Perhaps there was a touch of “sour grapes” about the criticism, for Workington were the only one of 32 sides in the competition who failed to score in that first leg, and it was the first time in two years that they had failed to score in a match on their own ground.
No doubt the Cumbrian side had felt they had been favoured with a cushy first round tie when they drew Keighley, and defeat was to them perhaps something of an indignity.
The Keighley pack of those days was certainly a tough one, and perhaps the football they played was not the most entertaining. But it proved successful, and such a pack of forwards today would probably be welcomed if it had the same success rate.
Like Mel de Lloyd a few years earlier, Brereton had less memorable milestones in his career. On November 24th 1951, he was sent off for a second time in successive weeks and was suspended for 12 matches.
For the second time in their history, Keighley reached the final of the Yorkshire Challenge Cup in 1951. In reaching the final they defeated Castleford, Halifax and Hunslet. Fartown was selected as the venue for the final and until the interval Keighley appeared to be reasonably well placed against their opponents – Wakefield Trinity. But in the second period Trinity played some fine football and gained success by 17pts to 3 pts.
And when Keighley returned to Fartown to play Huddersfield in a league match on November 17th Australian winger Lionel Cooper achieved a personal triumph by scoring ten tries in Huddersfield’s 48-3 win. He also kicked two goals making his points tally 34.
That Yorkshire Cup defeat seemed to have adverse effect on the Keighley players, for they won only one of their 20 remaining games up to the end of the 1951-52 season and they finished third from the bottom of the league.
Another landmark in Keighley’s history was reached when the 1952-53 season opened on September 6th. The eighth Australian Rugby League touring side opened their campaign with a game at Lawkholme – for the first time in front of the television cameras.
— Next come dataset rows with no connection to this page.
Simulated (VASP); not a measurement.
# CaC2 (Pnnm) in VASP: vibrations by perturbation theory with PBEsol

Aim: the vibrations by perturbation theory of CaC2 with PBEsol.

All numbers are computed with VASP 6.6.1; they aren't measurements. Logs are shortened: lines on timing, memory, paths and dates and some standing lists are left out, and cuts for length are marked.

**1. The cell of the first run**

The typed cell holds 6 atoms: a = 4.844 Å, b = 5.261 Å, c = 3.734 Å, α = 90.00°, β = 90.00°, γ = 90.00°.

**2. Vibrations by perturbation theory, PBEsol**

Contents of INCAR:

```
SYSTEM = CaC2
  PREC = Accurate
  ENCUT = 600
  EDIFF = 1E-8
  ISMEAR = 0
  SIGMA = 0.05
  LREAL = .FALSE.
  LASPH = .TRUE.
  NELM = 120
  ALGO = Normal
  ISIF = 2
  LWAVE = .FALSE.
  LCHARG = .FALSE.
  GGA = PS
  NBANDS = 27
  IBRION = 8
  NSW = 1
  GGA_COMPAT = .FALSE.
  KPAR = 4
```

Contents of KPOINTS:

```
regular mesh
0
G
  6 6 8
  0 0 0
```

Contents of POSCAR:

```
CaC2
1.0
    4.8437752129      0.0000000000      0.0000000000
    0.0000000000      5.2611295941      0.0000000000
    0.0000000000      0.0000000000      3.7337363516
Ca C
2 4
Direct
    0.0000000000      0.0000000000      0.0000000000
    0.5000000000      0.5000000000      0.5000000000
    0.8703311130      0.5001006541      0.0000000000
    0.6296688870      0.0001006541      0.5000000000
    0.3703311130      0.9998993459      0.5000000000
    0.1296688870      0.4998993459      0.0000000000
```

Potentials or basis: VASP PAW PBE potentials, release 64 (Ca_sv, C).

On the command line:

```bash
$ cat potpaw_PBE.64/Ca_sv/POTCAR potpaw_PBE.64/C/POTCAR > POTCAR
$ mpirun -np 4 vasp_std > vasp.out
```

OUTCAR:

Unfortunately Keighley were on the wrong end of a “good hiding” with the Aussies in attacking frame of mind. They topped the half-century and in the process beat the previous best score for a touring side in an opening match.
Also in September of that season Keighley made an important signing Harold Palin from Halifax. Formerly with Warrington and Swinton as a loose forward, Palin was one of many Keighley players who moved to the fullback position and made a success of it.
Palin was a fine goal-kicker and in his debut match against Castleford at Wheldon Road on September 27th kicked four goals in a 17-11 win. And by the end of that season he had eclipsed the club’s 46 year-old goalkicking record. He beat Bob Walker’s best-in-a-season in dramatic fashion, for after landing his 81st goal in the final match of the season at York he was later sent off by the referee.
Palin did not stay to improve on his record, for he had played only eight games the following season when Keighley signed full-back Bert Cook from Leeds. Palin decided to call it a day with his record for Keighley standing at 31 appearances, 112 goals and one try – a total of 227 points.
Besides the signing of Bert Cook, Keighley made several more acquisitions about this time. These included a contingent from Wigan, which included Neville Black and his halfback partner Albert Rowlands, prop George Woosey, second-row man Rod Raines and fullback Eric Johnson.
It also saw the introduction into the professional game of local product Terry HoIIindrake. Hollindrake developed into probably the best local man ever in terms of scoring points and achieving honours. He was signed from Keighley Albion in December 1951, and made his start as a fullback, though later he excelled at both centre and wing.
Hollindrake first played for Yorkshire in 1955 and in October of the same year he won a Test cap when he played on the left wing for Great Britain against New Zealand to become the first ever Keighley born Test player.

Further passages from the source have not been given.